PHOENIX — State lawmakers — all of whom are Republicans and Democrats — are moving to make it harder for the candidates from other political parties to run for office.
On the surface, HB 2608 changes the computation used to determine how many signatures are needed to get nominated. Right now it is one-half of one percent of eligible voters; this changes it to one-fourth of a percent.
But the fine-print detail changes who are “eligible voters” who can sign the petition. The measure, which was already approved by the House, received preliminary Senate approval Tuesday.
Under current law, that figure is based on the number of people registered with each political party. So for Republicans wanting to run for statewide office, that means 5,570 signatures.
The new formula, however, requires the computation to be based not just off the number of party adherents, but also political independents.
That’s not a big deal for Republicans, with the one-quarter percent of the new total coming up at 5,707.
For Libertarians, however, the story is totally different.
With just 27,706 registered with the party, it takes just 139 signatures for someone to get nominated to run for statewide office. But adding the independents to the calculation moves the requirement up to 2,987 names.
Sen. Steve Yarbrough, R-Chandler, said the change makes sense because existing law already permits candidates to get signatures not only from members of their own party, but also independents. And the 1,167,083 independents — 36 percent of total registration — outnumber those affiliated with any political party.
But Barry Hess, who has run for governor on the Libertarian Party ticket several times, said this is just another effort by the major parties — and the Republicans who control the Legislature in particular — to keep candidates from his party off the ballot.

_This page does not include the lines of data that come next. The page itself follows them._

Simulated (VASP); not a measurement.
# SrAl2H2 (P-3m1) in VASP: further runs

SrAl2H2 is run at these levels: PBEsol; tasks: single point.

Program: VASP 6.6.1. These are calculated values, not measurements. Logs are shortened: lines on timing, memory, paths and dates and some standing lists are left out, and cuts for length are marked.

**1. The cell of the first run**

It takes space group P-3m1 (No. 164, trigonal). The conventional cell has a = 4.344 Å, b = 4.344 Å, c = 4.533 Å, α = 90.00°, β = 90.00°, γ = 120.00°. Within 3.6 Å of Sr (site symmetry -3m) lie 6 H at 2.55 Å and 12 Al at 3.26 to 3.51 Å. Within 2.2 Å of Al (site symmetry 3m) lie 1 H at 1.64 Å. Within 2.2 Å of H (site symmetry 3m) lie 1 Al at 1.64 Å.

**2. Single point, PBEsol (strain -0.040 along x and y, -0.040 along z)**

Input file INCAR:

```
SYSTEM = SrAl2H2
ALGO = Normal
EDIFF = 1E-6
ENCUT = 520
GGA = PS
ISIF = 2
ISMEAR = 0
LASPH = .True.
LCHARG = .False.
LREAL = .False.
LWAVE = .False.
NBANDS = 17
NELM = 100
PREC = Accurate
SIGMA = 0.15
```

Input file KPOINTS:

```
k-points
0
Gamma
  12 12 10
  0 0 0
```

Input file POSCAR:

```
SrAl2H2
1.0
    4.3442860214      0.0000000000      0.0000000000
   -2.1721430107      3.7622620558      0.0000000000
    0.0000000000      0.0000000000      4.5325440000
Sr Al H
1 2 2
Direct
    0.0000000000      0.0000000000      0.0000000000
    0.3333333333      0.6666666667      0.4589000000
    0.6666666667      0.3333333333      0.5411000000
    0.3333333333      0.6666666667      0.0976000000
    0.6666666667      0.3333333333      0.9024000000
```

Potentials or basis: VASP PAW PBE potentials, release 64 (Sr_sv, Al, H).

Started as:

Yarbrough conceded: “What we have is that people who have historically been third-party candidates” have “been able to get on the ballot with an incredibly small number of signatures,” even though they have access to all those independents.
And Rep. J.D. Mesnard, R-Chandler, who is sponsoring the legislation, conceded two years ago, in pushing virtually identical legislation, his real goal is creating an easier path for GOP candidates to win.
He argued in 2013 that people try to “manipulate the outcome of elections by putting third-party candidates on the ballot” since all they need is a minuscule number of signatures.
Hess said Republicans are sadly mistaken if they think keeping Libertarians out will result in the election of more GOP candidates.
“They really are so small-minded as to think that Libertarians are just going to vote for anybody, a lesser evil,” he said.
Hess said if Libertarians can’t get their candidates on the ballot the regular way, they will write in names rather than simply vote for someone whose name is on the ballot.
“There is no good Republican, there is no good Democrat,” Hess said.
A voter-sponsored referendum to block the 2013 legislation, which also had other changes in voting laws, led to legislators repealing that measure last year.
HB 2608 resurrects this key provision from that bill.